By Charles Fulkerson

If you breathe Chicago Fire, then you owe it to yourself to take a deep drag on what I’ll call the Fire Farm Team.  Proof of its success is the Fire’s “home grown” player, Victor Pineda, becoming the first player to go through “the player development system” and sign a contract with the club last year.

Like the food pyramid, and the real thing in Egypt, the development pyramid is bottom heavy (loaded with players) and the top is much narrower and more competitive   (fewer and better players). The base of the pyramid is made up of numerous U8-U17 teams, also known as the Chicago Fire Juniors created in 2004. The U stands for “Under”, and the number represents the maximum age for that league. One anomaly is that you can have a highly skilled 14 year old playing on the U17 team, but it doesn’t go the other way.  No 20 year olds are playing on the U19 team.

The next level is divided into upper zones.  Zone 2 consists of U16 and U18, Chicago Fire Academy Teams created in 08.  Next up, Zone 3, U19-U23. Zone 3 is known as the Chicago Fire Premier, originally named Chicago Fire Reserves and created in 2001. Finally the best players graduate to Zone 4, known as THE BIGS or the Chicago Fire MLS, created in 1998.  Talent-laden players can skip zones, leap-frogging their way to the pros. Victor Pineda played two seasons with the Fire Juniors and then three seasons with the Fire Academy Teams. He made only token appearances with the U18s before signing a pro contract.
The farther up the pyramid you go, the fewer teams for that age zone. The pyramid system is based on kids “playing up the ladder.”  Weaker players fall off the ladder quickly at the lower rungs, or levels. Since the start of Chicago Fire Premier, 86 players have reached the pros.

There is a wild card, however.  That would be the Home Grown Player Rule. Players must play two seasons with a club before entering college for that Club to have a claim on him.  An MLS club can’t claim or “protect” a player once he’s entered college if he hasn’t fulfilled the 2-season rule. Simply put, that means if a team discovers a player after college, or if he’s played only one season with the club before entering college, they can only access that player through the Super Draft, as opposed to just signing him.

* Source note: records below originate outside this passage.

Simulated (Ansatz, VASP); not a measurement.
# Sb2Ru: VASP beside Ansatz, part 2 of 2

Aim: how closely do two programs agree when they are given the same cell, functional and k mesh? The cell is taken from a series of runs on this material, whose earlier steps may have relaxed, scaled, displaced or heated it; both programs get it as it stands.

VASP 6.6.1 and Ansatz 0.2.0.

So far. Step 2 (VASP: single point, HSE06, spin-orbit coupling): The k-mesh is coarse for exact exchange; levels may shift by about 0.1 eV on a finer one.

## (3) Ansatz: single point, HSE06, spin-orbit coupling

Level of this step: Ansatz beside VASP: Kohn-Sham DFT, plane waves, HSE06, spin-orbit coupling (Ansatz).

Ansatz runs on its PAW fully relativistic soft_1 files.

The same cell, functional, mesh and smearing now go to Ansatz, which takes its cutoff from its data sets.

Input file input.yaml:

“The ultimate goal would be to develop players who ARE ready to be professional at 18 and skip U20 (USL Super-20) and U23 (PDL). If a player has that special quality, they would play in the U16 & U18 Academy teams and forego high school soccer,” explains president of Chicago Fire Premier, Todd Short. “Upon high school graduation, (they would) sign a professional contract. The player would attend college and continue their education, but play only professional soccer.”

Prospects in the Development System that deserve a sharp eye, according to Short, include David Meves, Ethan Finlay, Kevin Cope, Tyler Polak, and Harrison Petts.